Problem
Autoscaling in Kubernetes (K8s) enables dynamic scaling of workloads based on resource utilization. However, for versions of the TFE Flexible Deployment Option (FDO) earlier than v202501-1, autoscaling configurations are not officially supported until v202501-1. Implementing autoscaling in these versions may lead to queued Terraform runs, potentially impacting workflow efficiency.
Prerequisites (if applicable)
- K8s Terraform Enterprise (TFE) Flexible Deployment Option (FDO) versions below 202501-1
Cause
-
In FDO versions below
v202501-1
, cluster scaling events during periods of heavy load can trigger micro-outages at the workspace plan/apply level. These brief disruptions frequently occur due to how FDO manages resource allocation and workload distribution in unsupported versions.As a result:
- Runs Get Queued: Ongoing and new runs are delayed, entering a queued state.
- No Relief from New Nodes: Even when Kubernetes deploys additional nodes, FDO cannot efficiently rebalance workloads, preventing the expected performance improvement.

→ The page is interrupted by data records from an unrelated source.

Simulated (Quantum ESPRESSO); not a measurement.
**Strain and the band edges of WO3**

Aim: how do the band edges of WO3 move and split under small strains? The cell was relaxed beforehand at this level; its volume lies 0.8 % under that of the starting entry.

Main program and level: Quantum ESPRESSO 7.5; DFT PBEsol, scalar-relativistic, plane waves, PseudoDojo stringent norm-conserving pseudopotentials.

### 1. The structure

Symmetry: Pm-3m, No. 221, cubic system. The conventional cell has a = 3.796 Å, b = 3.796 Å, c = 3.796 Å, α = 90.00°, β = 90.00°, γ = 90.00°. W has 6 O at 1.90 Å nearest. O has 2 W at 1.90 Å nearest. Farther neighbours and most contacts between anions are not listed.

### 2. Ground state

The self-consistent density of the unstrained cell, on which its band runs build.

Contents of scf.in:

- Resource Allocation Lag: FDO struggles to recognize and utilize newly added resources during autoscaling events, compounding delays.
Solutions:
- Upgrade to v202501-1 upon where FDO k8s autoscaling is supported
- With autoscaling enabled within the k8s environment, adjust the
TFE_RUN_PIPELINE_KUBERNETES_WORKER_TIMEOUT
setting in accordance with the recommended configuration